By now it has become clear that the Las Vegas job market will get a big boost in job growth in late 2009. Many of these huge condo and casino projects will be completing in 2009 and hiring new people to staff these luxury digs.
But for now unemployment is up to just above national levels. This is generally due to the closing of a number of large properties on the strip in order to build new giant projects thereby reducing the number of employees and secondly by the drop in residential real estate sales which have laid off construction workers, mortgage, title and real estate industry personnel. Remarkably, the figures have not gone up near as much as the job loss because Las Vegas has been diversifying and is still creating a great many jobs in a variety of industries.
Las Vegas is still getting approximately 5,000 new residents per month according to the Department of Motor Vehicle statistics. So why does Las Vegas still have a growing inventory of home for resale?
The initial upsurge of listed inventory of homes for sale came as short term investors (flippers) started to realize that the market was turning and was no longer appreciating and they needed to get out. This occurred, for the most part, in mid year 2006. Some insisted on not discounting their prices and this left those properties on the market as others were added.

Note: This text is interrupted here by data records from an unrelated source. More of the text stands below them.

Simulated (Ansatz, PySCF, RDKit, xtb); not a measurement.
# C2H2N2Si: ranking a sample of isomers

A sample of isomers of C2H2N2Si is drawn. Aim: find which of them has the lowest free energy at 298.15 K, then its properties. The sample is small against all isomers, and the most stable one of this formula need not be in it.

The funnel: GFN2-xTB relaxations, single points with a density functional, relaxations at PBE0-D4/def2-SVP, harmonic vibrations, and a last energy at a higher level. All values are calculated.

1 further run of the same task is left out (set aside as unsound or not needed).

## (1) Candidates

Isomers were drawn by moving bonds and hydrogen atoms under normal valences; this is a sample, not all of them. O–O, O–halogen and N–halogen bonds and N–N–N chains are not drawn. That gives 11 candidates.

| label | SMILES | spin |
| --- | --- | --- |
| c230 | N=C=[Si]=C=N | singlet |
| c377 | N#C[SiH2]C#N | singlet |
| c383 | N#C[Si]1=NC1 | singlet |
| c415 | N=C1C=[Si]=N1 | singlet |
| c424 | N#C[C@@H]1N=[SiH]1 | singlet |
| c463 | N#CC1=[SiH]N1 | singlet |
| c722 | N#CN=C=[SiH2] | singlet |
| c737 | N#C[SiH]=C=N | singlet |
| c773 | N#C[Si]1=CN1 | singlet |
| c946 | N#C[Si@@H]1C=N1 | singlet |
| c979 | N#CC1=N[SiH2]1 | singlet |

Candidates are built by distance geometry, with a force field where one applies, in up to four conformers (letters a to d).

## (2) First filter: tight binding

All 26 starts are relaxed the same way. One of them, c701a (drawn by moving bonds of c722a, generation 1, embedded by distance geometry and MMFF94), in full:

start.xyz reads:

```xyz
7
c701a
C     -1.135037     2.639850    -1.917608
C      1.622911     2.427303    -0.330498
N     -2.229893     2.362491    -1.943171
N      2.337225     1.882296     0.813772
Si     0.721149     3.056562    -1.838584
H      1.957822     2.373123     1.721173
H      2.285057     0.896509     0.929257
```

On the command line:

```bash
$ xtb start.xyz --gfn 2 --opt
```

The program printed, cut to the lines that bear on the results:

Las Vegas for about 3 years was well publicized as a get rich quick place for real estate investing. This created a buying frenzy with bidding wars for a very low supply of homes with people camped out at subdivisions just for a chance to buy one. As these people began to realize that the Las Vegas real estate market had peaked they all rushed to unload their holdings. It is estimated that as much as 20% of the market is investor owned.
Because real estate was escalating in cost from 2003 through 2005 the mortgage industry loosened their requirements on loans and credit became very easy to get. This allowed many full time residents that could not prove their full income due to cash tips, to now qualify for a home loan and stop renting. Because many of these people had marginal credit and no down payment, they were given sub-prime (exotic) loans. Many of these loans started out with at an extremely low interest and then reset in 2 to 5 years to a new much higher rate.
So now we have investors and new homeowners competing for the same homes and thus escalating prices further. Investors were also able to get no principle, stated income (exotic) loans with low down payments. It seemed like everyone that came to Las Vegas even on vacation became a real estate investor.
Today all the available loose exotic mortgages are gone. All the Buying short term investors (flippers) are gone. All the employees that can’t prove their income are no longer Buyers because they can’t qualify for the loan. Those people who may be in the market to buy a home often times are waiting to see if the market will discount further before they buy. This has left Las Vegas with far fewer Buyers.
Now add to this equation the home owners that took out exotic loans several years ago. Remember that the interest rates reset to a much higher rate? Well right now and through 2009 we are going to see a lot of these loans reset which can almost double the home Owners monthly payments. Many of these people can no longer afford their homes and they can no longer qualify to refinance.
So now we are seeing a flood of repossessions and foreclosures adding to the real estate inventories. And these people will have to go back to renting and loose any credit that they may have built.
The Nevada legislature recently passed a law to help future borrowers here in Nevada. It basically said that if the Lender didn’t prove the ability of the Buyer to be able to pay for their loan at the highest rate the loan could be adjusted too, then the Lender was guilty of a felony. As a result many lenders will no longer be offering stated income loans in Nevada. This gives homeowners trying to refinance and save their homes even fewer chances of doing so. So in the end the State of Nevada is kicking many current home owners out their doors, by eliminating financing options that were available prior to the passage of this law.
It has been estimated that 50% of all home sales in Las Vegas were financed by exotic mortgages in the last 4 years. It is further estimated that as many as 56% of these loans may end in foreclosure. This would result in flood of properties being offered for sale in the Las Vegas real estate market.
So what will stop all this doom and gloom in the Las Vegas real estate market? The change in the market will be stimulated by increased employment, foreign currency and a continued influx of new residents.
In the short term from now until the last half of 2009 Las Vegas may be in for a rough ride. With population increases of approximately 5,000 new residents per month including retirees who do not need jobs. Heavy new job demands are forecast to actually fall short of the available employment pool in 2009.
the value of the dollar in relation to foreign currency is making Las Vegas a real estate bargain for many International Buyers. All of this can turn this market very quickly. For the balance of this year look for some rough roads as this market shakes out. But in 2009 expect a Sellers market.
All this reminds me of the wealthy real estate investors mantra “Buy when everyone is selling and Sell when everyone is buying!”